Kiku Chen later became the mayor of Kaohsiung City in 2006, while Annette Lu rose to vice-presidency in 2000. In 1970, Lu had already become a well-known feminist in Taiwan. She founded a feminist printing press, established a coffee shop for conversations on women’s empowerment, and created a hotline for domestic violence victims. During Martial Law, secret police continued to infiltrate her organizations. In an article from Taipei Times, Lu writes, “Most astonishingly, no one would have dreamed that 20 years after the military trial following the Kaohsiung Incident on Dec. 10, 1979, a defense lawyer, Chen Shui-bian, and a defendant, me, would be elected in March 2000 as the president and vice president at the crowning moment of Taiwan’s struggle for democracy.” However, Lu faced many challenges as the first female vice president, which she describes as “a culture shock for society”. She was called a “lunatic” and “the scum of the nation”. During her vice presidency, she had traveled to Latin America and Africa to create alliance and friendship with leaders. She also states that in Taiwan, “women’s liberation went hand-in-hand with the political liberation from autocracy to democracy”. (Lu 2014)

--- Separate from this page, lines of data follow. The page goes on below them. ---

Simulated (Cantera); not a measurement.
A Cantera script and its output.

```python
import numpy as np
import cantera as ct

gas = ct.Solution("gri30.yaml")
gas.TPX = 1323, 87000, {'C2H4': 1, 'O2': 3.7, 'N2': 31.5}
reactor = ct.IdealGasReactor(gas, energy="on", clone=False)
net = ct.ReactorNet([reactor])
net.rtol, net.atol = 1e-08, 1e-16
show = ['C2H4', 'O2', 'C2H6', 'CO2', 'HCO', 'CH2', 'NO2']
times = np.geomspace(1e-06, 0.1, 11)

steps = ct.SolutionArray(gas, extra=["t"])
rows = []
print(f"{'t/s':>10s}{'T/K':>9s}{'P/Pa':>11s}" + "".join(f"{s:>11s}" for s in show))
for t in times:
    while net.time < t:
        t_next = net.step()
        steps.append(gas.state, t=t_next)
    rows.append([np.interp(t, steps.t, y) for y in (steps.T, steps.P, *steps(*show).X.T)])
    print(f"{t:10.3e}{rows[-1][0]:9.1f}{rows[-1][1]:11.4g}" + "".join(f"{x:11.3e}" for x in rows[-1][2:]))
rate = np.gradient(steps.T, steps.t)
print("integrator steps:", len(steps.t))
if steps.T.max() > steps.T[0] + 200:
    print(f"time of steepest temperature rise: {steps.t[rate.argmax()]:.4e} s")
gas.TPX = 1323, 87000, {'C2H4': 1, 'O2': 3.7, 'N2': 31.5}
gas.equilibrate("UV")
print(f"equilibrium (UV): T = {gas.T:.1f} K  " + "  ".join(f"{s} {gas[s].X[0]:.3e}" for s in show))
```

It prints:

After the Martial Law was lifted, the music industry began to rise.  In the late 80’s and early 90’s, population who viewed themselves as “Taiwanese” rose and a movement for eventual independence began. (Ng 1998) In 1996, the first direct presidential election took place, and Lee Teng-hui became Taiwan’s first elected president.  With the rise of the “Taiwanese national identity” came popular hakkien songs. Jody Chiang 江蕙, Chang Hsiu Ching 張秀卿, Stella Chang 張清芳. Some of the most prominent female singers in the decade that followed included Feng Fei-fei 鳳飛飛, Teresa Teng 鄧麗君, and Chen Ying Git 陳盈潔. It was no coincidence that the lifting of Martial Law ushered the music industry into decades of unprecedented success. Taiwanese music, Taiwanese pop, and Aboriginal music started playing on television and radio stations. Although Mandopop continue to dominate the market, these artists were able to reclaim a tradition that was lost during previous political climates. Some prominent male singers during this time included Jung Hung (known for “One Umbrella” 一枝小雨傘)  and Chen Lei (“Happy”  歡喜就好), who are two of the many popular singers who began to produce “happy “ and “spirited” songs that contrasted the “dark” and “tired” songs that came out during Martial Law. (Tsai 2002)

Prominent female singers during this time included Feng Fei-fei, Jody Chiang, and Teresa Teng. These are some of my parents’ favorite singers. I chose to highlight these three artists because of their prominence in Taiwanese (dialect) songs. I have always known about them even though I was not born during their time. They are still widely talked about by mainstream media today, and I hear their songs everywhere. These female “divas” have made a lasting impression in Taiwanese pop culture, and their fame symbolize more than just a successful music industry. It also represents a new era in Taiwan’s cultural expression. With the lifting of the Martial Law, these female icons were able to rise and expand the scope of Taiwanese music to more than just Japanese and Mandarin renditions of art. Feng Fei-Fei is known for her brilliant outfits and was known as the “Queen of Hats” because of her signature headwears. Jody Chiang became known as the “Queen of Taiwanese Music” as she brought her trademark Taiwanese ballads and folk songs to unprecedented levels of artistry. Chang Hsiu Ching, who is from a city not far from my grandparents, rose to prominence especially in the 90’s for her style, humble backgrounds, and songs that resonated with local people and their daily lives. One of her most famous songs is  “Chhia-chām” or “Train Station 車站”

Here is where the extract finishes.